Temporal Human Visual Attention in Window Views: Dynamic Gaze Patterns Analysis and Deep Learning-Based Spatio-Temporal Saliency Estimation

Poletto, Arnaud

master thesis

Poletto, Arnaud

August 19, 2025

Windows in modern architectural environments serve as essential interfaces connecting indoor spaces to dynamic outdoor views. Although traditional view assessment frameworks have provided valuable insight into static view properties, they fall short of capturing the temporal and dynamic aspects of real-world scenes. Addressing this gap, this thesis introduces a novel approach that combines eye tracking data, advanced computational analysis, and deep learning to model how occupants visually engage with window views over time.

Using the new ViewOut dataset, which incorporates moving content using real-time video capture with virtual reality-based gaze tracking and video recordings of real-world scenes, this research systematically investigates the factors influencing visual attention in view-out scenarios. Our analysis reveals that: • Primary visual features (e.g., contrast and color saturation) attract attention significantly above chance level—even when controlling for general fixation tendencies. • Depth cues lead to increased attention toward distant elements, with a higher fixation count on background features. • Human figures attract stronger attention than vehicles, while both resulting in significantly more fixations than the average fixation density across scenes, highlighting the particular salience of social and semantic objects. • Dynamic objects, such as moving vehicles and pedestrians, capture and sustain attention significantly more than non-moving elements.

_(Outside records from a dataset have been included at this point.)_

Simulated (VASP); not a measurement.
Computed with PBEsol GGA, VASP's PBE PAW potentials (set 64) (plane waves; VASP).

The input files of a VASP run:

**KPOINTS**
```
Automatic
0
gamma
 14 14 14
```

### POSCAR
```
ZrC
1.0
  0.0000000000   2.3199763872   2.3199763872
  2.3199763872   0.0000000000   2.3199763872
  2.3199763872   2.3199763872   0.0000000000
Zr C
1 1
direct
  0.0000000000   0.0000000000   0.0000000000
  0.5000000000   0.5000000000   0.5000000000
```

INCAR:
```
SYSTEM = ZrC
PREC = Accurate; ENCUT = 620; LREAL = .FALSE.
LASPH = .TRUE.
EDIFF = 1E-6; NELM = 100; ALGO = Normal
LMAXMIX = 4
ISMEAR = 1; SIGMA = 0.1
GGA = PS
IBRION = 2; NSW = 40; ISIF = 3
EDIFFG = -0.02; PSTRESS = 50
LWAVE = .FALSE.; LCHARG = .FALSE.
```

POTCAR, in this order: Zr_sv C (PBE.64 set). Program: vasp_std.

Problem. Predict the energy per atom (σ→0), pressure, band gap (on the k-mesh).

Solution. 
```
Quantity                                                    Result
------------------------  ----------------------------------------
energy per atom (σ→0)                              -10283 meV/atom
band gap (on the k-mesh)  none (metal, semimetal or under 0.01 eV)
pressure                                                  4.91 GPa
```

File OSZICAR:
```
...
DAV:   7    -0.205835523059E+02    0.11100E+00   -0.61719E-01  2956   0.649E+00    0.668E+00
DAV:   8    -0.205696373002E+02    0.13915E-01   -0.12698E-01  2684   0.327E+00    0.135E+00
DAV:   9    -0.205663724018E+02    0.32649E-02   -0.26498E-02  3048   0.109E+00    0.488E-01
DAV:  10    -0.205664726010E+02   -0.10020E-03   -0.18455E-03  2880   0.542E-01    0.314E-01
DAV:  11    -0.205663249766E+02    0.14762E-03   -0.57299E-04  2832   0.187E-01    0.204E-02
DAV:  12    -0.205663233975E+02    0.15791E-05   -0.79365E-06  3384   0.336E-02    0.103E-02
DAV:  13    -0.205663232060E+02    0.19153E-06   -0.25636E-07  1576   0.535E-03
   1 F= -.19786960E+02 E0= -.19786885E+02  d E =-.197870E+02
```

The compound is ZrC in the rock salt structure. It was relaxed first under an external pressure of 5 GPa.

Based on these findings, this work develops the Spatio-Temporal Attentive Message Passing Graph Neural Network (STAMP-GNN), a deep learning model capable of saliency prediction across multiple input modalities (images or videos) and prediction tasks (global or temporal attention patterns). Key innovations of this model include: • An attentive message passing mechanism to capture spatio-temporal relationships within videos. • The capability to predict temporal attention patterns from both image and video inputs while improving global saliency predictions. • Competitive performance across diverse saliency benchmarks such as our own view out dataset and standard benchmarks such as SALICON and DHF1K datasets, demonstrating the model's effectiveness across different contexts.

The results demonstrate how this interdisciplinary approach, which integrates computer vision techniques with traditional built environment analysis, can advance view quality assessment beyond static evaluations to capture dynamic visual engagement patterns. This research provides a foundation for incorporating dynamic gaze behaviors into architectural design, enabling more engaging and user-centric environments.